There was a time when Thirsty Ear seemed poised to redefine jazz for a new millennium. Unfortunately, last decade’s (now seemingly defunct) Blue Series never quite delivered on a promise that was probably too vague to begin with. Brilliant improvisers like Matthew Shipp and William Parker aimed to meld their chosen idiom with hip-hop, electronica, and all things culturally relevant in a series of collaborations with artists like Antipop Consortium, El-P, and DJ Spooky—worthy efforts, but albums that rarely brought out the best in anyone involved. Meanwhile, the various electronic-tinged jazz CDs released under Shipp’s name had their moments, but the “DJ” element tended to be the weakest link, often holding the instrumentalists back, never pushing them into the future.
Shipp redeems himself for any and all artistic missteps on his latest outing. J Spaceman (of Spiritualized) and John Coxon (of Spring Heel Jack, itself a veteran of several Blue Series albums) each play electric guitars, while highly versatile drummer Steve Noble rounds out the quartet. Together they make up Black Music Disaster, a joking reference to a negative review of a Cecil Taylor/Anthony Braxton concert in Italy, and quite possibly the best band name of the century, not to mention one of the least accurate. Their self-titled album clocks in at less than 40 minutes and appears to have been recorded in a single live take without further overdubs or manipulation. And it all plays out as one track, ebbing and flowing and floating out of time.
The first thing to note about this album is that Shipp switches from piano to Farfisa organ and stays there. This is significant because of its freeing effect; stepping outside of his comfort zone, Shipp avoids habits picked up over several years of playing predominantly one instrument. His characteristically heavy block chords sound different, but an ominous mood remains—suggesting at times a more avant-garde take on silent-film accompaniment — and all despite (or because of?) the lightweight connotations of the Farfisa. Listeners versed in out-leaning jazz of the 1960s and ‘70s might think of Larry Young’s later Blue Notes or Sun Ra’s occasional organ forays; those who have kept up with such things more recently may recall the spacier moments of Jeff Palmer or John Medeski. And, in the best tradition, Shipp allows a clear-cut groove to establish itself at the appropriate moment (anchored by Noble, whose malleable sense of time is easy to overlook because it never really calls attention to itself).

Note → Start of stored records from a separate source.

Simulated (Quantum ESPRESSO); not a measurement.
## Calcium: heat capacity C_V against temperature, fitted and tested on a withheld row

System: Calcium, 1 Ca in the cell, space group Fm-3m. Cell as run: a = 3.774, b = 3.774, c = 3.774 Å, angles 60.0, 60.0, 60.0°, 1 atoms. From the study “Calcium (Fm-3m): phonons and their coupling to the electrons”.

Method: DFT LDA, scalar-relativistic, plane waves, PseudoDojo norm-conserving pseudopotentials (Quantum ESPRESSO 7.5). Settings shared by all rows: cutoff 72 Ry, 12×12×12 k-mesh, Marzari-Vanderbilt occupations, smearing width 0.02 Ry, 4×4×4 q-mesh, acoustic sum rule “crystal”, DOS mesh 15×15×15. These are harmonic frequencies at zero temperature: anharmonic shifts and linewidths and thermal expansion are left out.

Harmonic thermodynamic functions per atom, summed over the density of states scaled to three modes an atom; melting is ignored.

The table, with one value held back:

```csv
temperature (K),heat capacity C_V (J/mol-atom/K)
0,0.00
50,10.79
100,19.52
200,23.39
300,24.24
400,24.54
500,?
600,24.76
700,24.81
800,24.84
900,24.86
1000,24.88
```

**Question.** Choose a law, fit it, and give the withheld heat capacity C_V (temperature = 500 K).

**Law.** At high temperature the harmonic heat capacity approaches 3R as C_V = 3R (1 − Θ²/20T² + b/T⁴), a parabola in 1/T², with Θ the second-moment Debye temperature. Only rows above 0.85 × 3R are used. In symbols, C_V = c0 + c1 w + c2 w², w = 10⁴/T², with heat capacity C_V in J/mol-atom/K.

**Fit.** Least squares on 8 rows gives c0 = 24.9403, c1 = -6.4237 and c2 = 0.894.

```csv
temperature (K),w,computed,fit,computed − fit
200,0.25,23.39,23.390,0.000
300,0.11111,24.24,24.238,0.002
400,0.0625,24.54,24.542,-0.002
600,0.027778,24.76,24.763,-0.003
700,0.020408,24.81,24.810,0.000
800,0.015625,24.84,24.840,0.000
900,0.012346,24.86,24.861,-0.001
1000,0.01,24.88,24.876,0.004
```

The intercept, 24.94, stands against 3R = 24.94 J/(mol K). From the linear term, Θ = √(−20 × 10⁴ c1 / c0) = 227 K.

Texture and tone take precedence over any sort of traditional solo structure here, and this leads to the second surprising thing about the album. For a collective improvisation including dueling electric guitars, the overall sound is much less cluttered than one might expect, as the guitarists appear to be taking turns—or at least generally staying out of each other’s way—for the first several minutes of the piece, building up to a sort of dramatic climax at which time both are audibly doing different (though sonically similar, even inter-related) things at the same time, and eventually powering down again. Messrs Spaceman and Coxon serve up shards of sound that compliment (and respond to) what the organ is doing, but they avoid shredding for the sake of shredding. It makes the whole “jazz” label almost irrelevant, in much the same way Sonny Sharrock threatened to on any number of records going back to the mid-’60s.
Significantly, the blurring of boundaries between “jazz,” “rock,” and “noise” (or whatever more specific term one might care to apply) never feels forced on Black Music Disaster; it just happens. The lack of pretension is refreshing because there is never any sense that the music is being crushed under its own conceptual weight. In short, this is what the Blue Series should have sounded like all along.